Notes from Annapolis: A New Day in the New Year

As we all know, in the month of November, Marylanders went to the polls and elected a new governor, new members of the General Assembly, new local government officials, and a new Congressional delegation. While the faces representing Marylanders in the federal system have remained the same, in January 2015 there will be significant changes in the composition of the officials in state government. While Democrats still dominate the Maryland General Assembly, the Republican Party has made major gains. Aside from the victory of Governor-elect Larry Hogan, there is a huge turn-over in the membership of the House of Delegates and the Senate with more Republicans who have been elected to the General Assembly than in previous years. At present, the Democratic leadership team in the General Assembly (under the aegis of Senate President Mike Miller and House Speaker Mike Busch) is organizing to fill slots in the various committees of the General Assembly.

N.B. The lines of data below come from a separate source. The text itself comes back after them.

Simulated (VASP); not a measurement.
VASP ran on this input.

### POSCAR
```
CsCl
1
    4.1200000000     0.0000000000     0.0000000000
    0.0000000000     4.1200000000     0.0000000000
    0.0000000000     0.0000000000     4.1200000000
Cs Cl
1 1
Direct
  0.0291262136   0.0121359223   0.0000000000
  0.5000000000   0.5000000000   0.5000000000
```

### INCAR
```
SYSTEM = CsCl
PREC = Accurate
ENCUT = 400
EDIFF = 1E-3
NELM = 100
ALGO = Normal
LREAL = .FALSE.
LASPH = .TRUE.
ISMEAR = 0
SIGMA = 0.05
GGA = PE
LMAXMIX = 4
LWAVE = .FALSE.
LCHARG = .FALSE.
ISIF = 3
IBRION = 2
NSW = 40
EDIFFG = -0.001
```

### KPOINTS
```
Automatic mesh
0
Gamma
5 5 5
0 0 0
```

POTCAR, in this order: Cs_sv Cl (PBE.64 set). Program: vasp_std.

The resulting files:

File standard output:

As of the date of this edition of the Lifson Law E-Newsletter, the first round of chairs of certain standing Senate Committees was announced. The new chairs for the 2015 session of the Maryland General Assembly include the following people: Sen. Bobby Zirkin, Baltimore County, Judicial Proceedings; Sen. Jamie Raskin, Montgomery County, Executive Nominations and Joint Committee on Legislative Ethics; Sen. Edward Kasemeyer, Howard and Baltimore Counties, Budget and Taxation; Sen. Joan Carter Conway, Baltimore City, Education, Health and Environmental Affairs; and Sen. Katherine Klausmeier, Baltimore County, Rules. So far, only Del. Maggie L. McIntosh of Baltimore City has been officially chosen to be the chair of the House Appropriations Committee. In addition to the selection of committee chairs, the Democratic leadership in the Maryland General Assembly is also charged with the delicate task of assigning members of the General Assembly to specific committees. Not only must the preferences of the members of the General Assembly be considered, but the various committees must be balanced in terms of the geography, party affiliation, and professional backgrounds of the members. This assignment of various members to specific committees will be critical for lobbyists and citizens generally who care about legislation in Annapolis.